How to detect that sequence of points belong to some model of first order theory?

Assume that every neural network can be recast to the sequence of layers (https://arxiv.org/abs/2106.14587 has chapter how to do this). Assume that layer U has N neurons. The set of possible activities of layer U forms the N-dimensional vector space. Each concrete state of layer U (in the sense of activities) can be described by N-dimensional vector (point) in this space.

Assume, that NN functions or learns and assume that some First Order Theory (set of variables and functions and set of predicates/relations (Boolean valued functions) over them) exists (or gradually evolves) at layer U. Each FO theory can have one or more models in some semantic space https://en.wikipedia.org/wiki/First-order_logic#First-order_structures. Essentailly - model is the full or partial assignment: 1) values to the variables; 2) concrete mappings from D to D to each function symbol; 3) concrete mappings from D to Boolean to each predicate or n-ary predicate (relation) symbol.

Obviously, if layer U contains some theory then the sequence of N-dimensional vectors (points) that are sampled during the functioning of the neural network from this layer U, those points belong to one or other model of the same theory (depending on the input data for the concrete instance of functioning).

My question is: is there algorithm/approach/efforts/theory how to detect that sequence of points belongs to one or different models of the same theory and is there algorithm/approach how to recover this theory (apparently in the symbolic form modulos the language or language expressions) from the sequence of points that belong to one or different models of this theory?

I am not sure - maybe my problem is already considered in the literature (e.g. as rule induction, as inductive logic programming or as program synthesis in general) and I should only consider the re-application of the algorithms of the considered problem in my case? Or maybe my case is generalization that is not feasible to be handled? In any case my question stands open about the detection and recovery of theory.
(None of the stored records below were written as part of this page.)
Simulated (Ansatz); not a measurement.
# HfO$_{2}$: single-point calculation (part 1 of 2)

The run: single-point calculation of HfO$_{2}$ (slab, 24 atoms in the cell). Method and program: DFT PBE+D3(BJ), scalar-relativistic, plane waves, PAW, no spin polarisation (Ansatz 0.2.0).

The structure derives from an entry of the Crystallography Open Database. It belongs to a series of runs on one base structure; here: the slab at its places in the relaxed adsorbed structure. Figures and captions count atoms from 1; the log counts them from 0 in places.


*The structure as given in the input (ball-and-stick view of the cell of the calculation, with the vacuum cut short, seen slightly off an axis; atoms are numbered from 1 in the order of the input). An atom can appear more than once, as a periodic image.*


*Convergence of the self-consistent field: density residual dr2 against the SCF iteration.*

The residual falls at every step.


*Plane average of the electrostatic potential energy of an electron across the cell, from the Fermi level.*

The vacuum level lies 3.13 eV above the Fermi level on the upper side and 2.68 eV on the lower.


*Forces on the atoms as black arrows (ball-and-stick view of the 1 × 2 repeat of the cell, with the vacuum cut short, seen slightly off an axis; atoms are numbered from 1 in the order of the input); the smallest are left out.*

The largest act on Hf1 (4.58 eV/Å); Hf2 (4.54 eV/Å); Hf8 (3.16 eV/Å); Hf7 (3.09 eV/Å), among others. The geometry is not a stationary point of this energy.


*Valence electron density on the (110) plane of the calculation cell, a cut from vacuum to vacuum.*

There are topological methods of poing cloud analysis (e.g. computing the presistent homologies from the point set), maybe such algebraic topological invariants that ar computed from the point set can discriminate among the theories or even can help to recover theory?

There is promising book about such themes https://www.routledge.com/A-Functorial-Model-Theory-Newer-Applications-to-Algebraic-Topology-Descriptive/Nourani/p/book/9781774633106 but it seems to be fruit of predatory publishing and I am not sure about its reputation, I believe it may have low reputation although some ideas, insights and connections can be fantastically relevant and worthy.